A cosmic adventure blending mythology, science fiction, and elemental wisdom, Jahan Loh’s debut CASETiFY collection reimagines ancient traditions through a contemporary lens. Known for collapsing the boundaries between street culture, fine art, and pop iconography, the Singapore-born artist transforms the phone case into an intimate, everyday canvas, one that explores ideas of prosperity, abundance, and the rituals we carry with us daily.
Unveiled at the exclusive Jahan Loh × CASETiFY ARTiSTS Collection evening, the collaboration celebrates the intersection of art, design, and lifestyle, pushing Loh’s long-held belief of art beyond the gallery and into the public realm. Drawing from three bodies of work that fuse mythology, sci-fi, and cultural symbolism, the collection invites its audience to hold a small universe in their hands. We sat down with Loh to discuss designing at an intimate scale, translating storytelling into functional objects, and what it means for art to live and travel with us every day.

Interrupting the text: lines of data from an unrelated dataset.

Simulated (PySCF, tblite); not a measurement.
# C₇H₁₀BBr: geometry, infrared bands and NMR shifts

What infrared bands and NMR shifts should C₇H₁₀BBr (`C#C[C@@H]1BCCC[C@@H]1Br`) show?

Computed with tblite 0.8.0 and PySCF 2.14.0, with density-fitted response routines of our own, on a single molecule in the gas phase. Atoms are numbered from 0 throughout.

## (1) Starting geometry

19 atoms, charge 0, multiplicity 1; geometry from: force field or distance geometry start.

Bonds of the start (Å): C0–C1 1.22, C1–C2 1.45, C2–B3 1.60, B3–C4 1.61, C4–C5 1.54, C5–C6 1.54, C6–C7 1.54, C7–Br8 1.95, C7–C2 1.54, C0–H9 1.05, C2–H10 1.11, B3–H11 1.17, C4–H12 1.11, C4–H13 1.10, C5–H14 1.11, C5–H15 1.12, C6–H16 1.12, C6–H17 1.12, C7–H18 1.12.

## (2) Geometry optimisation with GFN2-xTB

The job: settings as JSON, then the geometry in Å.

Bakchormeeboy: How does designing for something as personal and functional as a phone case change the way you think about scale, detail, and storytelling in the art?
Jahan Loh: Designing a phone case forces you to think in a very intimate scale. It’s not something people observe from a distance, it’s something they hold, touch, carry every day. So the storytelling of my art has to be condensed, almost like a miniature universe. Every line, every symbol, every placement matters more. It becomes less about spectacle and more about closeness, art that lives in your hand.
Bakchormeeboy: CASETiFY sits at the crossroads of tech and lifestyle. What excited you most about translating your visual universe into tech accessories, and what challenges surprised you?
Jahan Loh: What excited me most was the idea that tech accessories are the new everyday canvas. Phones are almost like a part of us, they travel with you, they witness your life. Translating my universe onto them felt like placing my characters into modern rituals. The challenge was learning how design lives on an object with real constraints like camera cutouts, edges, different juxtapositions for each phone model actually pushed the creativity further.

Bakchormeeboy: Many of your works explore the everyday becoming extraordinary. How does this philosophy show up in the CASETiFY collection?
Jahan Loh: That philosophy is at the heart of it. A phone case is such an ordinary object, like our portal into the world, designing the case of this portal turns something functional into something imaginative, reminding you that wonder can exist in the most everyday things.
Bakchormeeboy: Your art often lives in galleries or public spaces. What does it mean for your work to now live in people’s hands, pockets, and daily routines?
Jahan Loh: It means a lot to me. When art leaves the gallery and becomes part of someone’s daily rhythm, it becomes alive in a different way. It’s no longer something you visit occasionally — it becomes a companion. The work travels with you, gets worn, touched, carried through the city. That feels deeply aligned with where I came from, street art has always been about living with the public.

Bakchormeeboy: Can you walk us through one or two designs that feel especially personal?
Jahan Loh: The spaceman design is the most personal. That character has been my alter-ego for decades, a symbol of migration, dreaming, distance, and the optimism of a better world. Other elements in this capsule draw from the Chinese Five Elements, each element offers a different kind of energy, something to suit different needs.
Bakchormeeboy: Collaboration requires balance between artistic freedom and functionality. How did you and CASETiFY navigate that?
Jahan Loh: CASETiFY was very respectful of my voice. We approached it like design and storytelling working together keeping the core motifs of my art intact while adapting them to function as objects. It wasn’t about compromise, it was about translation.

Bakchormeeboy: Street art is about accessibility and visibility. Do you see this collection as an extension of that ethos — a new kind of public art for the digital age?
Jahan Loh: Absolutely. Street art was always about reaching people where they are, outside traditional spaces. In today’s world, phone cases are almost like moving walls, they travel through crowds, subways, cities, across countries. So yes, I see this as a new canvas and an integral part of contemporary life.
Bakchormeeboy: For someone discovering your work for the first time through this CASETiFY collaboration, what do you hope they feel or understand?
Jahan Loh: I hope they feel curiosity and connection. That my world is playful on the surface, but layered with emotion, memory, and mythology. I want them to sense that the everyday can hold wonder, and that even a small object can carry a larger universe, one that blends street culture, heritage, and the dream of the future.